Chapter 5, entitled “The gender pay gap in the financial sector: Where do we stand?”, addresses the issue of the gender pay gap within the financial system. To this end, it first reviews the main treaties and legal acts that formalise the principle of equal pay for men and women, from the Treaty of Rome to the main European directives. It then analyses the theoretical and empirical studies on the issue, which for the financial sector are still at an embryonic stage. The second part of the chapter focuses exclusively on the financial system, analysing the evolution of the gender pay gap over time and the differences across geographical areas and economic sectors. The assessment is performed using data collected by Eurostat and the European Banking Authority, and also provides a focus on the gender pay gap in the UK banking sector. Finally, the chapter explores the most recent laws on the gender pay gap passed in several European countries and the recent “gender neutrality principle” of banking remuneration practices. The chapter closes by proposing some actions that need to be taken by banks to close the existing gap.
Chapter 6 (“Gender diversity in the insurance industry: Progress made and next steps”) can be divided into three sections. The first shows the main evidence from the few studies conducted so far on insurance companies, underling above all a scant presence of female directors and the lack of a significant relationship between board gender diversity and corporate performance. In the second section, some data on the current presence of women in the workforce of these financial institutions, including managerial and top positions, are reported. Finally, the third section focuses on three leading insurance companies in the European market (Axa, Zurich Insurance, and Assicurazioni Generali) which are particularly attentive to gender diversity in order to highlight the progress that this sector is making towards achieving greater gender equality.
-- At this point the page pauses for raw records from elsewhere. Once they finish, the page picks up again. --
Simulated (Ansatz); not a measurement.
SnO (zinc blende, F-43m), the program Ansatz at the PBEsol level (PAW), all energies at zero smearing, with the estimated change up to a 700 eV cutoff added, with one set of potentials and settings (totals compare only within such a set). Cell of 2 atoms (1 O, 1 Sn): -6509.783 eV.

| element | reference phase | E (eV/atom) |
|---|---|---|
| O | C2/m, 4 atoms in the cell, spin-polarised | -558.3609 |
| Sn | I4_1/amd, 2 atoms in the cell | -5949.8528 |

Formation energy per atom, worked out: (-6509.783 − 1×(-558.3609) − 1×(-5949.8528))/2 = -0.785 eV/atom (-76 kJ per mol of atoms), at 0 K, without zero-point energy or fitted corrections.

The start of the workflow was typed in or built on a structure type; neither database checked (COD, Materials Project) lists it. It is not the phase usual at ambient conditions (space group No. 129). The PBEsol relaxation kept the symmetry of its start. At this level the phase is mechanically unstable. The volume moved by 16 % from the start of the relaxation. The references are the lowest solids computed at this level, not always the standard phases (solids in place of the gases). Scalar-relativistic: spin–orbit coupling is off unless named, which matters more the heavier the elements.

Chapter 7 (“Women in the asset management sector”) focuses on the role of the asset management (AM) industry in adopting and disseminating gender diversity principles. To this end, the chapter opens with a brief analysis of the rationale behind the importance of gender diversity in this industry and focuses on the still high barriers that women encounter and face. The second section analyses the main regulatory initiatives put in place by both European and US regulators to promote gender diversity in the asset management sector. The third section deals with the current adoption by mutual funds of investment strategies focused on the promotion of gender equality. This is followed by an overview of the main gender diversity funds that some important asset managers (Nordea, Fidelity, RobecoSAM, UBS Asset Management, and State Street Global Advisors) have chosen to place recently on the market. Finally, the chapter ends with an in-depth look at the main initiatives adopted by some AM trade associations (Investment Association, Finance Finland, and Assogestioni) aimed at encouraging AM firms to increase the uptake of gender diversity policies and standards.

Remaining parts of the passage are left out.